Posted: Sat Apr 03, 2021 1:46 pm
by Korona
Use -mstack-alignment=8 in your kernel to make sure that this does not bite you.

Re: Clang emits code making ESP unaligned. Compiler bug?

Posted: Sat Apr 03, 2021 2:26 pm
by vvaltchev
Korona wrote:Use -mstack-alignment=8 in your kernel to make sure that this does not bite you.
Just tried: https://gcc.godbolt.org/z/MGo7f7a8P
Unfortunately, it has no effect :-(

Re: Clang emits code making ESP unaligned. Compiler bug?

Posted: Sat Apr 03, 2021 2:56 pm
by vvaltchev
Update: the problem can be reproduced even by just using _Atomic(bool):
This code:

Code: Select all

#include <inttypes.h>
#include <stdatomic.h>
#include <stdbool.h>

extern _Atomic(bool) var;

void foo(void) {
    atomic_store_explicit(&var, false, memory_order_relaxed);
}
Generates:

Code: Select all

foo:                                    
        push    ebp
        mov     ebp, esp
        sub     esp, 1                          # Unaligned stack ptr!
        mov     byte ptr [ebp - 1], 0
        mov     al, byte ptr [ebp - 1]
        mov     byte ptr [var], al
        add     esp, 1
        pop     ebp
        ret
Check on Compiler Explorer: https://gcc.godbolt.org/z/d891bPjYh

Re: Clang emits code making ESP unaligned. Compiler bug?

Posted: Sat Apr 03, 2021 3:07 pm
by kzinti
I guess the easiest thing to do here then is to align your stack when entering interrupt handlers... It's one more instruction... Not great, but sounds like it is necessary.

Re: Clang emits code making ESP unaligned. Compiler bug?

Posted: Sat Apr 03, 2021 3:11 pm
by thewrongchristian
kzinti wrote:I guess the easiest thing to do here then is to align your stack when entering interrupt handlers... It's one more instruction... Not great, but sounds like it is necessary.
It won't help. The CPU has already pushed the eflags, esp and cs onto the stack with the dodgy alignment before your interrupt code even has a chance to run.

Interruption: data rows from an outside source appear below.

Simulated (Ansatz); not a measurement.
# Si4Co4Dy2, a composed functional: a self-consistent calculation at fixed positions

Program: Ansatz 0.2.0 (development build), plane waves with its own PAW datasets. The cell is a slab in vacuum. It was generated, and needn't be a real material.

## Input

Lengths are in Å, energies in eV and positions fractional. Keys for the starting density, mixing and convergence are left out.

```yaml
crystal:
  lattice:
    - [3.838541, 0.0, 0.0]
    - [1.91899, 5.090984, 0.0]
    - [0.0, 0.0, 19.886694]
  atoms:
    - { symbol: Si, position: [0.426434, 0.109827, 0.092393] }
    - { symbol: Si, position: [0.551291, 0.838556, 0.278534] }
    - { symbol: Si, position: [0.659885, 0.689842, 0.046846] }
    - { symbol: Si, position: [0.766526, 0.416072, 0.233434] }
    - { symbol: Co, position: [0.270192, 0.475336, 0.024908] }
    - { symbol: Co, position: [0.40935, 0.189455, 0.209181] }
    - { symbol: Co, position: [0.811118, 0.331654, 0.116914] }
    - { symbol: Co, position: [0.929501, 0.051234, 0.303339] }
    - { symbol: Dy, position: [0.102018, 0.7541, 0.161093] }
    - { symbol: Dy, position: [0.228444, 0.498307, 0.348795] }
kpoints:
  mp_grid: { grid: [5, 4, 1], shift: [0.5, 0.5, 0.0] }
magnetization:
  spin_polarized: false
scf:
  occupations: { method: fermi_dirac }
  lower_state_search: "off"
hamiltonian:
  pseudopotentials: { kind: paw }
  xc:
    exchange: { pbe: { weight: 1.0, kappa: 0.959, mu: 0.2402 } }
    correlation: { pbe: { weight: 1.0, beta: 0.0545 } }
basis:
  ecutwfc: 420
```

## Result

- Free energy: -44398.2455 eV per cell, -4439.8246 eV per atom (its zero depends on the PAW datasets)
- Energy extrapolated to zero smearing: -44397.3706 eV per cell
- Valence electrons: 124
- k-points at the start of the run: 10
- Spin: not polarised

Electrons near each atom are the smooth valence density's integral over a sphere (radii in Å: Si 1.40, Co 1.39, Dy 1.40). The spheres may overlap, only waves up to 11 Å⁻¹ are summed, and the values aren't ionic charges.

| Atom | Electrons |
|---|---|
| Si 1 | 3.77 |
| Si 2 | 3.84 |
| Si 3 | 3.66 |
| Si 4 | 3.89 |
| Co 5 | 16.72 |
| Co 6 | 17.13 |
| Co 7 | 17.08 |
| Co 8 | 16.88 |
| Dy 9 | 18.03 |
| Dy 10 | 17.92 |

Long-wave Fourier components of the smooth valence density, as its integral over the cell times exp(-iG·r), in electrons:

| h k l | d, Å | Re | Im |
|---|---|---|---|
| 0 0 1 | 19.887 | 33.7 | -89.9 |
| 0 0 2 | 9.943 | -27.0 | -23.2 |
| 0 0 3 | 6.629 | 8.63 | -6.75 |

Re: Clang emits code making ESP unaligned. Compiler bug?

Posted: Sat Apr 03, 2021 3:13 pm
by kzinti
thewrongchristian wrote:It won't help. The CPU has already pushed the eflags, esp and cs onto the stack with the dodgy alignment before your interrupt code even has a chance to run.
But that doesn't matter. x86 is perfectly happy working with unaligned addresses.

The concerns as I understand it are:

1) Respecting the ABI
2) Performance when executing kernel code

Both are addressed with aligning the stack before entering C code.

Re: Clang emits code making ESP unaligned. Compiler bug?

Posted: Sat Apr 03, 2021 3:13 pm
by Korona
Hm, that looks quite scary indeed. It'd suggest to report it as a Clang bug (mention the interrupt use case).

Re: Clang emits code making ESP unaligned. Compiler bug?

Posted: Sat Apr 03, 2021 4:01 pm
by vvaltchev
I reported the bug: https://bugs.llvm.org/show_bug.cgi?id=49828
But later I've also found this: https://groups.google.com/g/llvm-dev/c/ ... O7J0baAAAJ

It looks like @kzinti might be right, but I hope the clang guys will suggest something else (e.g. an option).
The problem is that adjusting the stack pointer doesn't look like so simple to me. Maybe I'm not thinking clearly at the moment, since it's late but, let's still consider my low-level IRQ handler:

Code: Select all

FUNC(asm_irq_entry):

   kernel_entry_common
   push_custom_flags (0)

   push offset .irq_resume
   mov eax, esp
   cld            # Set DF = 0, as C compilers by default assume that.
   push eax
   call irq_entry

   add esp, 8     # Discard the previousy-pushed 'eax' and .irq_resume

.irq_resume:
   pop_custom_flags
   kernel_exit_common

END_FUNC(asm_irq_entry)
Sorry for the assembly macros, but I suppose that with them the code is still understandable.
Now, between "push offset .irq_resume" and "mov eax, esp" I could do something like: "and esp, ~3", and the stack pointer will be aligned but the "struct regs" will be unreadable because now I've moved 0..3 bytes away from it. So, I not only have to re-align the stack pointer, but also shift the whole struct by 0..3 bytes. That's a nightmare.

Btw, do you know my theory about why the Linux guys haven't hit this problem yet? Linux compiles with clang (as far as I know) and it has support for UBSAN as well, but "-fsanitize=alignment" is not turned on for architectures supporting unaligned access. And, even if you turn it on, it will just log a ton of unaligned access warnings. Not panic handling like in my case.

If feel like I have no much choice other than not enabling "-fsanitize=alignment" for clang. Just, I'm tried on having to handle an infinite amount of IFs in the build system and #ifdefs in the code for supporting stuff :-(

Re: Clang emits code making ESP unaligned. Compiler bug?

Posted: Sat Apr 03, 2021 5:12 pm
by thewrongchristian
vvaltchev wrote: Btw, do you know my theory about why the Linux guys haven't hit this problem yet? Linux compiles with clang (as far as I know) and it has support for UBSAN as well, but "-fsanitize=alignment" is not turned on for architectures supporting unaligned access. And, even if you turn it on, it will just log a ton of unaligned access warnings. Not panic handling like in my case.
Your example is not optimized. As soon as you enable even minimal optimization (-O), the problem disappears:

https://gcc.godbolt.org/z/Y4xc66MqT